Question

If the intensity of the gravitational field at all places inside the Earth is presumed to be constant, then the relation between the density of the Earth ($\rho $) and the distance (r) from the centre of the Earth will be?
(A) $\rho \propto r$
(B) $\rho \propto \dfrac{1}{r}$
(C) $\rho \propto \sqrt r $
(D) $\rho \propto \dfrac{1}{{\sqrt r }}$

Answer 1

Hint:
The gravitational intensity depends on the Earth and the distance at which it is being calculated. The mass is also related to the volume and the density of the Earth.
Formula used: $E = \dfrac{{GM}}{{{r^2}}}$, where E is the gravitational intensity, M is the mass and r is the distance at which the intensity is being calculated. G is the universal gravitational constant.

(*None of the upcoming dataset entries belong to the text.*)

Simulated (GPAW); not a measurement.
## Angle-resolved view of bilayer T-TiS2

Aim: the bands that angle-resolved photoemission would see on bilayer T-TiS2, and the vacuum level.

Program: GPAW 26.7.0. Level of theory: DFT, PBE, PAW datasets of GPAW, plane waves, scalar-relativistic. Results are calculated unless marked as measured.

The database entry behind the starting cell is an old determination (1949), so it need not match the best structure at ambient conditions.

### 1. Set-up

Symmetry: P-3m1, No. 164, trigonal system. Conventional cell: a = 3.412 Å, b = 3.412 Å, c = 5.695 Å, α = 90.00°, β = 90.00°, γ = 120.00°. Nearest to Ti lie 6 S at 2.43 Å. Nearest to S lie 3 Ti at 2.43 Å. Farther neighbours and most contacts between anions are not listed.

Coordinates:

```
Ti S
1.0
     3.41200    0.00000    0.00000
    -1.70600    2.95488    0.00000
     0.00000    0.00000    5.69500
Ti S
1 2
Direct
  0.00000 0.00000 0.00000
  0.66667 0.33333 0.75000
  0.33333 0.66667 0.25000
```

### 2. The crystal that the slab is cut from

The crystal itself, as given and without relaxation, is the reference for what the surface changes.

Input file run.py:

Complete step by step answer:
The intensity of the gravitational field at any point uses the force experienced by any object placed at any point due to the Earth’s gravitation. In this question, we are asked to determine the relation between the density of the Earth and the distance of this object from the centre of the Earth provided the gravitational intensity remains constant.
We know that the gravitational intensity is given as:
$\Rightarrow E = \dfrac{{GM}}{{{r^2}}}$
We also know that the mass depends on the density as:
$\Rightarrow M = \rho V$
Here, $\rho $ is the density of the Earth, and V is the volume encapsulated in the given distance r. This volume will be the volume of a sphere of radius r. Hence,
$\Rightarrow V = \dfrac{4}{3}\pi {r^3}$
The gravitational intensity will become:
$\Rightarrow E = \dfrac{{G\rho V}}{{{r^2}}} = \dfrac{{G\rho \dfrac{4}{3}\pi {r^3}}}{{{r^2}}}$
Solving it further gives us:
$\Rightarrow E = \dfrac{{G\rho 4\pi {r^3}}}{{3{r^2}}} = 4\pi \dfrac{{G\rho r}}{3}$
Now, since this intensity is constant, and so is G, we can rearrange the above equation to get a relation as:
$\rho \propto \dfrac{1}{r}$.
Thus, the correct answer is option (B).

Note:
We saw that the gravitational field intensity depends inversely on the radius of the sphere, so where is it maximum in context of the whole Earth. Since the Earth is an oblate spheroid, it bulges out in the middle which is at the equator. That is why the poles are a little closer to the centre of gravity. Thus, the intensity of gravity is the maximum at the poles as compared to the equator on the surface of the Earth.